I’ll have more commentary on this later but it seems Rebirth is an even bigger and more sustained hit than New 52. I think New 52 had a bigger gap to overcome so it seems like a bigger hit at this point, but the numbers are there.

With nearly 12 million comic books shipped this past summer, DC’s Rebirth is showing no signs of slowing down.

Comic book fans have enthusiastically embraced the superhero relaunch in staggering numbers. Since the debut of the initial book, DC UNIVERSE: REBIRTH SPECIAL by Geoff Johns, combined sales have pushed 12 million physical periodicals through comic book retailers worldwide in record time. A total of 11 issues exceeded 200,000 units shipped, an additional 60-plus issues shipped more than 100,000 copies each and 21 issues have gone back to print multiple times.
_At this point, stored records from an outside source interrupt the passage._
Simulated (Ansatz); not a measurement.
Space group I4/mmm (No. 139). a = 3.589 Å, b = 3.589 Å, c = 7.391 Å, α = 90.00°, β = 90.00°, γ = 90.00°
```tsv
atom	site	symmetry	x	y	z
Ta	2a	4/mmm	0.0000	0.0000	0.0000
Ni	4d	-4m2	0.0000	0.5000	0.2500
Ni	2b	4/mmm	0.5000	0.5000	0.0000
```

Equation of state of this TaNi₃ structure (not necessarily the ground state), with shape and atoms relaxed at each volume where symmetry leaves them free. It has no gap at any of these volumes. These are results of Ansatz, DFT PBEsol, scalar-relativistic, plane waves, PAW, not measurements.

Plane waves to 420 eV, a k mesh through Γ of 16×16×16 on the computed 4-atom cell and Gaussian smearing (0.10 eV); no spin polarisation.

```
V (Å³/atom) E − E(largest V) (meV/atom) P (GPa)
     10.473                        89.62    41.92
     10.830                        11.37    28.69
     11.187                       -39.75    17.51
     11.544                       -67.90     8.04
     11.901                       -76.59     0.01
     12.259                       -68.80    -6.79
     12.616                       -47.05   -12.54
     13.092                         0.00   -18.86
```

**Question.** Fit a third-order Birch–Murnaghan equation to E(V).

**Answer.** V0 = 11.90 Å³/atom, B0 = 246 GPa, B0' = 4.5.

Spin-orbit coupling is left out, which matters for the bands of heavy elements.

Last June, DC launched Rebirth, one of the most ambitious publishing initiatives in the company’s 80-plus-year history. This new lineup of stories includes a combination of DC favorites, as well as new titles, and restarted most titles at issue #1. Top comic talent was recruited for the publisher’s iconic line of books, such as SUPERMAN, BATMAN and WONDER WOMAN, which became available twice monthly. In addition, DC’s two flagship legacy titles resumed their original issue numbering, also shipping twice monthly: DETECTIVE COMICS picked up with issue #934, while ACTION COMICS continued with issue #957.

“This is the biggest story in comics publishing right now—fan and retailer demand for these books is at an all-time high,” said John Cunningham, DC’s Senior Vice President of Sales and Trade Marketing. “This summer we’ve sold more issues over 100,000 units than we did in all of 2015.”


The flagship book, Geoff Johns’ DC UNIVERSE: REBIRTH SPECIAL, recently went back to press a fifth time and has sold nearly 350,000 copies. Best-selling writer Johns, who is also the company’s President and Chief Creative Officer, oversaw the creative direction of the entire Rebirth line of books. Working in tandem with DC Publishers Dan DiDio and Jim Lee, this line-wide launch focused on themes of hope and optimism and returned the DC Universe to a more closely knit superhero continuity.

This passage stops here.